Whisky or Whiskey?

What is the difference between whisky and whiskey with an ‘e‘? Well, according to the Oxford Dictionary the definition is the following:


Pronunciation: /ˈwɪski/ noun (plural whiskies)

1 (also Irish & US whiskey)
[mass noun] a spirit distilled from malted grain , especially barley or rye:
a bottle of whisky
[count noun] :
he poured her a stiff whisky
2 (whiskey) a code word representing the letter W, used in radio communication.
Origin: Early 18th century: abbreviation of obsolete whiskybae, variant of usquebaugh

Spelling help: When referring to the alcoholic spirit from Scotland, use the spelling whisky (plural whiskies). Whiskey, with an e (plural whiskeys), is the spelling used in Ireland and America.

So in the Oxford Dictionary it appears that in Ireland and in the US the spelling is whiskey and in the rest of the world, the spelling is whisky. So do the producers follow this “standard”? There is no doubt that Scotch is always whisky and never whiskey. The Irish are consistent in their use of whiskey.

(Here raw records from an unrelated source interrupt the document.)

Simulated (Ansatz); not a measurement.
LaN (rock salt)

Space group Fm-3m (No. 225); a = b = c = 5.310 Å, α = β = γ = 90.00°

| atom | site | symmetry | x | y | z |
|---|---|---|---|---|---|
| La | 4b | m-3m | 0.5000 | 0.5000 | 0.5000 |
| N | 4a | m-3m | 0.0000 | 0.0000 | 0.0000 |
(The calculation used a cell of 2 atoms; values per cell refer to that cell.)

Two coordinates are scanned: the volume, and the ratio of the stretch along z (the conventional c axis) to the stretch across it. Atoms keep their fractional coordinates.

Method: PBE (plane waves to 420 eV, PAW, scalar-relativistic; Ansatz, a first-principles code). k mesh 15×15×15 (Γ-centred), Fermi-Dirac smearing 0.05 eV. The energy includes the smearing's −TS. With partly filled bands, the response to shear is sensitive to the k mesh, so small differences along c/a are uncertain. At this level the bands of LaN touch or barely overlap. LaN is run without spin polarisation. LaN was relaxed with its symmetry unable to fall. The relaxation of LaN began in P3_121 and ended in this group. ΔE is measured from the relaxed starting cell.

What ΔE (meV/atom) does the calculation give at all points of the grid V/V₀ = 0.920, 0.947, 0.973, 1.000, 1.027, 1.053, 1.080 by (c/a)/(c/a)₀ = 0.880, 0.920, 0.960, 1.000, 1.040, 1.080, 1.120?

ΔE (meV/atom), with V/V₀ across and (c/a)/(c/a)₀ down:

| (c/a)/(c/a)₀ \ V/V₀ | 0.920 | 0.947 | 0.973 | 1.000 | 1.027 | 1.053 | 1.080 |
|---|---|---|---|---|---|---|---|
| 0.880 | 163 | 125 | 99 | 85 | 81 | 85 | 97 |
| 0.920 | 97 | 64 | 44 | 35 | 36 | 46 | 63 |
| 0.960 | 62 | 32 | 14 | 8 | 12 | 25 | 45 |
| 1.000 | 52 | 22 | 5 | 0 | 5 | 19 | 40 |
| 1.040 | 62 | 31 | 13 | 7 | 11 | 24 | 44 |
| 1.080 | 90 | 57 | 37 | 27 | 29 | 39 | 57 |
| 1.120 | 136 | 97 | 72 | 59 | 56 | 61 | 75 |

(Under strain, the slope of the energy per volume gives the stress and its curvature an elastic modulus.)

In the US, however, you will see both used even though the majority of producers use whiskey. For example you have Jack Daniel’s and Jim Beam whiskey but you also have George Dickel and Maker’s Mark whisky. Actually, the official spelling in America is whisky. The Bureau of Alcohol, Tobacco and Firearms decreed it so in 1968.

The Canadians are also a bit indecisive whereas the Japanese are pretty consistent in their use of whisky. In the iWhiskyWhiskey app, the following naming standard is used:

  • Scotch whisky
  • Irish whiskey
  • American Whiskey
  • Canadian whisky
  • Japanese whisky

Not so much because of the explanation in the Oxford Dictionary but more because, that is what the majority of whisky/whiskey producers follow.